(*1951 & *1932)
I was born on Redbank farm in Rangemore, known to locals as Nyama Endlovu [meat of an elephant]. I got married to a man whose parentage was half-and-half like mine. – Edna (R).  And I grew up alone, practically…never married or had children. – Ethne (L). ​​​​​​​On our mother’s side we had a Ndebele Gogo [granny], Songophi Mafuyana, and a British grandfather, Joseph Bunting-Gray. Although our mother was bilingual, one of our sorrows is that we never learned to speak siNdebele – only English was spoken at home. Our grandfather from our father’s side came from Madras, India, to South Africa. He worked as a chef on the railways in Cape Town, came to Zimbabwe by train, and married our other grandmother, who was a Cape Coloured-German mix.
What a wonderful person Gogo was. For an uneducated woman, she taught her children, washed and ironed and everything. But then, she had a husband who was with her, and taught her a lot! She also learned how to sew, so our grandfather bought her a machine. She sewed for her children. In the photo you can see the boys wearing dresses she made! [laughter].

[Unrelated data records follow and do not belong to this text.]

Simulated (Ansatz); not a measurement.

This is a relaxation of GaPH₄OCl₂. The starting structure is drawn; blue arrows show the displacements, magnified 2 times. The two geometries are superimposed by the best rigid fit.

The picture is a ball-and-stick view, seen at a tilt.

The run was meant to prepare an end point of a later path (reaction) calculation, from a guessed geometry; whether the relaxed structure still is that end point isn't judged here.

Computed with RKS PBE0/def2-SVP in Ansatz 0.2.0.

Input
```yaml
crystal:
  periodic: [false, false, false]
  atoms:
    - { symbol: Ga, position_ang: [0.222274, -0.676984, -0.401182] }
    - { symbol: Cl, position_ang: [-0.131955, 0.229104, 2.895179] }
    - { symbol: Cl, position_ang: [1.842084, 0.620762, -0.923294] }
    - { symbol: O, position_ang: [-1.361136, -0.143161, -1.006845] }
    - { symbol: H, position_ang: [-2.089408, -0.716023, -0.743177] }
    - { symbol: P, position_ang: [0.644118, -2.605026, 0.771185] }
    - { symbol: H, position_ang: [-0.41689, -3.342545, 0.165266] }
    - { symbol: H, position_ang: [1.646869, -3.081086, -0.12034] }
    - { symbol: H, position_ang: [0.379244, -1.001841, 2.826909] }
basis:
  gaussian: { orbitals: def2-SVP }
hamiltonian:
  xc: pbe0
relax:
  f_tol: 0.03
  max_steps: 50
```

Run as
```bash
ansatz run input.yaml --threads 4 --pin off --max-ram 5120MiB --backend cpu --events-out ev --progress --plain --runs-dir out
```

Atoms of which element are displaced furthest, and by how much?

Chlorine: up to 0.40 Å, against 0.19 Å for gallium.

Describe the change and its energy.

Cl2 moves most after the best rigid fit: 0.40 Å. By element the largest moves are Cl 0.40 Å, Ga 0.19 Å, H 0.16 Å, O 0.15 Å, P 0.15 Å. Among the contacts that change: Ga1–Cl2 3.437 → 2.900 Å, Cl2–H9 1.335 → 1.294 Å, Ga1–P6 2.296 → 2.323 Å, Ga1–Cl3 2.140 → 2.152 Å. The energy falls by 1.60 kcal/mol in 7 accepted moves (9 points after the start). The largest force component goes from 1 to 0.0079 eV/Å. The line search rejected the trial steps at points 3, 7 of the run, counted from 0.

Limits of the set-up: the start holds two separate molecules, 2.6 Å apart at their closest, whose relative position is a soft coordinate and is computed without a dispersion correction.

Our grandfather, Joseph Bunting-Gray, came to Rhodesia when the British needed reinforcement for the Matabeleland uprising. In 1892 he landed at the City Hall grounds in Bulawayo after coming up by ox wagon from Johannesburg, South Africa – 16 oxen altogether pulled the covered wagons. When he died in 1967, our grandfather was one of the few White men who had stayed with his Coloured children to the end. He even had a fall-out with the Cape Coloured headmaster at McKeurtan [former Coloured school in Bulawayo], who did not want African-European ‘halfies’ at his school, also called ninety-nines – so not quite hundred percents. My grandfather went straight to the Education Department and said: “our children were born in this country, get these Cape Coloureds to go back to South Africa, this school is built for our children not theirs”.​​​​​​​
Photo: Joseph Bunting-Gray (R) and daughters (L). Ethne and Edna's mother standing at far right.
There was animosity between the two Coloured groups – Capies and Halfies. In the early days it was wretched. But every now and again it rears its head, although it's not an everyday occurrence because the community is so mixed now.
Two of our grandfather's sons had to fight in WW II. The British Royal Air Force (RAF) used Rhodesia as a training ground. An RAF airman crash-landed on our farm in the kopjies [boulders]. It hit the Old Man square, as at the time two of our uncles were away at the front in Abyssinia. Both came back home. 
One of things that Coloured soldiers were promised by the government those days, was farmland as a thank you for the war effort. Our uncles went to the necessary offices when they came back, but they were never given anything. It made them so bitter.
Our mother was a classical singer. The governess of Bulawayo heard my mother sing and put her in touch with a music teacher in Cape Town, who trained her. She would sing at weddings, and at parties. And my father used to play the guitar. I have a treasured memory of a day that we went out on a picnic out to Malemi dam, full of water and surrounded by kopjies. We had our lunch and went kopjie-climbing. My mother climbed up and started singing… and her voice! It carried right across the kopjies, the acoustics were perfect. She had a powerful voice. There were many whites parked along the road and they got out of their cars to listen to her singing. Oh, it was beautiful! Our mother got her powerful singing voice from her [Ndebele] mother. They used to sing while doing their washing down by the Khami river.
Photos: Maleme dam and the Matopos Hills.
We learned to play the piano and dance. I later taught piano and dancing at Rangemore school. Now this song that I just hummed…Gogo told our mother that when the White people came into the country, the Ndebele were running into the Matopos Hills. Now there are a lot of swamps there, and one man sang this song as he was being sucked down: “the white man is running after us, I am going to die! But he must know that this will be my country". And when old C.J. [Cecil John] Rhodes was on his deathbed, he hummed the same song as he passed. Being a White man, he didn’t know the Ndebele language, but he knew the tune. Even though the song was very derogatory towards the Whites. One of the lines of the song is so sad you know, as the Ndebele man is going down in the swamp, he is singing: “I will follow the dust of the zebra as they run off into the sunset”. Gogo used to sing this song. That’s gone with the generations now. 
I started gardening when my husband was sickly. He died when I was 48. I used to grow vegetables and had private customers. Ever since then, I got into hard work – Edna. She doesn’t know her limits! You know what, I reckon when she is in the garden, she sees God’s creation. It brings her a sense of peace and calm, especially when she wastes water [laughter]! – Ethne.